Fergus Cullen: You thanked the wrong guy, PSNH!
Produce reliable power, get sued by environmentalists. Restore power after an act of God, face hearings about what took you so long. Thank a customer for shoveling out his meter, get inquiries from a skeptical writer.
"Dear Mrs. Columnist," began the letter addressed to my wife that arrived last week. "As our meter readers have to walk through deep snow and climb over banks daily during the winter months, it is a pleasure to find someone like yourself who has cleared a path to the meters. We would like to express our appreciation for your thoughtfulness in taking the time from your schedule to think of the meter reader. Thank you for your cooperation. Sincerely, PSNH Customer Service."
Isn't that sweet? A February Valentine from our friendly default provider. I'm not just an account number to them! It's a little creepy, but they notice my shoveling habits! Bet they liked all those Christmas lights, too. They think I'm a great guy!
Except I didn't shovel out my meter. My meter's just in a convenient spot, that's all. I do as much to keep the meter clear of snow in February as I do in July. I wish I were a thoughtful guy, worthy of praise, but I'm not. Thank the builder.

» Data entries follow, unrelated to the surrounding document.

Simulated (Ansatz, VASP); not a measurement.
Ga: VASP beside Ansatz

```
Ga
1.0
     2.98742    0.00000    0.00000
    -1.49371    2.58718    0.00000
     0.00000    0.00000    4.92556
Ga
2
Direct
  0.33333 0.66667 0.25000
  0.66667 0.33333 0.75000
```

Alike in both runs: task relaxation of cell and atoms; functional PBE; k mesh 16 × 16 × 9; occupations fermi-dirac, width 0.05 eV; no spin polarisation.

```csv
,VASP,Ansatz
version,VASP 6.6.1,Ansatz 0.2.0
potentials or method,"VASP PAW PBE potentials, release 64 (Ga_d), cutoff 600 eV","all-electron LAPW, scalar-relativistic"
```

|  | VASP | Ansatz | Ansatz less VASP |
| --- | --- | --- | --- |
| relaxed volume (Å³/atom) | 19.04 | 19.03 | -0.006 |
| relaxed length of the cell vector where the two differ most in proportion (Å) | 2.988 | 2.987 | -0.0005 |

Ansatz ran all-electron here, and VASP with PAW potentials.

And wait a sec. Didn't I pay for this transparent piece of PR fluff? The letter was mailed pre-sort first class, which makes me feel less special. They must send out lots of them.
Might my getting such a letter have anything to do with that other letter in my stack, the one from a competitor asking me to switch to them as my power supplier and get a lower rate than PSNH charges?
What's next, anniversary cards? "Can you believe we've been together four years already? It's electric! We know a handsome guy like you must get other offers from pretty girls who want to hook you up with service. We appreciate your fidelity. You'd never cheat on us, would you?"
Here's an idea, PSNH: Keep the letter and lower my bill by a corresponding amount. That's a thank you I'd appreciate.
Imagine if the Postal Service sent such letters. "We're sorry the town plowed a big snowbank at the end of your driveway after you'd shoveled for two hours and taken off your boots. Your extra effort digging out your mailbox makes us all the more grateful for the opportunity to deliver bills to you, like this one from PSNH." We'd say, no wonder the post office is broke.
Only a monopoly like the postal service, and a quasi-monopoly like PSNH, sees that people are using its product less and concludes it should raise prices. PSNH already lost nearly all its large, commercial customers in the early years of deregulation, and now they are losing tens of thousands of residential customers to a dozen competitors that are taking advantage of current low natural gas prices to undersell PSNH.
And PSNH has already gone broke, of course. Last month marked the 25th anniversary of PSNH's infamous 1988 bankruptcy in the wake of the Seabrook construction debacle. Just as PSNH pushed cost overruns at Seabrook onto ratepayers, they are trying to push the $422 million Bow coal plant scrubber onto consumers as well.
The scrubber was meant to cost $250 million originally. What incentive does PSNH have to keep costs down when it can always go to the Public Utilities Commission for billions in rate recovery from little old ladies paying $40 a month?
A spokesman for PSNH assured me the letter was not sent with public relations in mind, has nothing to do with the aggressive marketing from competitors, and did not come out of PSNH's rate recoverable budget. Meter readers can flag a customer as deserving of such a letter. Thousands are sent each month. The cost, PSNH claims, is minimal compared to overtime and worker's comp caused by snow. People who are recognized for clearing their meter tend to keep their meters clear in the future as well.
So, my meter reader's the nice guy. I'm just a cynical customer.